As far as it relates to hair, I see profiles of newly natural and long time natural women all the time who remark that one of the reasons they went natural is because their voluminous hair seemed to suit their personality better because they are so outgoing. Where does that assessment leave me? Even though I have fine hair, it’s still fuller than it ever was when it was relaxed. But because I don’t have a gregarious personality to go along with my hair, I have to wonder if a number of people think that natural hair just doesn’t suit me as people sometimes equate big or curly hair with a big personality. Not that I care what other people think. My hair never really took to relaxers well and fake hair also damaged my strands. So for both practical and emotional reasons, being natural is the only way for me to go. However,  it took a few months for me to adjust to it and there were times when I nearly went back to relaxers because I wasn’t sure if I was confident enough to wear my hair the way it grew out of my scalp. Ignorant comments from people who don’t understand natural hair can easily wear a person down if they aren’t prepared. It didn’t take long for me to learn that in order to be successful as a natural, you have to transition your mind and well as your hair. Confidence isn’t reserved for people with just one personality trait. It’s something that can be learned and built upon no matter where you are on the personality spectrum. Honestly, if it were not for sites like Naturally Curly and Black Girl with Long Hair, where I saw people flourishing with their natural hair, I doubt I would have developed the confidence and the skills to continue on this journey.

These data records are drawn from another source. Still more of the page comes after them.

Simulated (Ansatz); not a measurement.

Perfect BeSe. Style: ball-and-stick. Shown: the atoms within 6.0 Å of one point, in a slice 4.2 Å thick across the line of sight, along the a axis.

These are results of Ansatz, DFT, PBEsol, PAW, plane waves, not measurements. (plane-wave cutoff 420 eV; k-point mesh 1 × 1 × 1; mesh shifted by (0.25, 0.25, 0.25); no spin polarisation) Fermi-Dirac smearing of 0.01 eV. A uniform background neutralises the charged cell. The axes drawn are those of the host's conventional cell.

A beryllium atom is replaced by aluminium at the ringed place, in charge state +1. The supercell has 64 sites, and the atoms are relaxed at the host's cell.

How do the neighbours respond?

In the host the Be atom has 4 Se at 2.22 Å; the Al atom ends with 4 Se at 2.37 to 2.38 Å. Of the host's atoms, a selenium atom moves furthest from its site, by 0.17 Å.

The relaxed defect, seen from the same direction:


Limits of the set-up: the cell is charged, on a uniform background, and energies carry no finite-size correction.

I also have to say that being introverted with the kind of hair that isn’t widely accepted can draw attention to yourself that you may not necessarily want. Speaking only for myself, it can be draining to answer questions about how I got my hair to look the way it does because I either get blank stares or exclamations that the person asking could never go natural because they don’t have good hair. It can be threatening and violating to have people just reach out with their grubby hands to touch it, often without asking permission. It’s not in my nature to want to be in the spotlight, but introverted naturals sometimes are because our hair is a novelty in a lot of circles. I still haven’t found effective ways in order to deal with this issue. Which makes me wonder if natural hair is best suited for extroverts. Do you really think that certain textures or hairstyles suit certain personalities more than others? I’d like to know.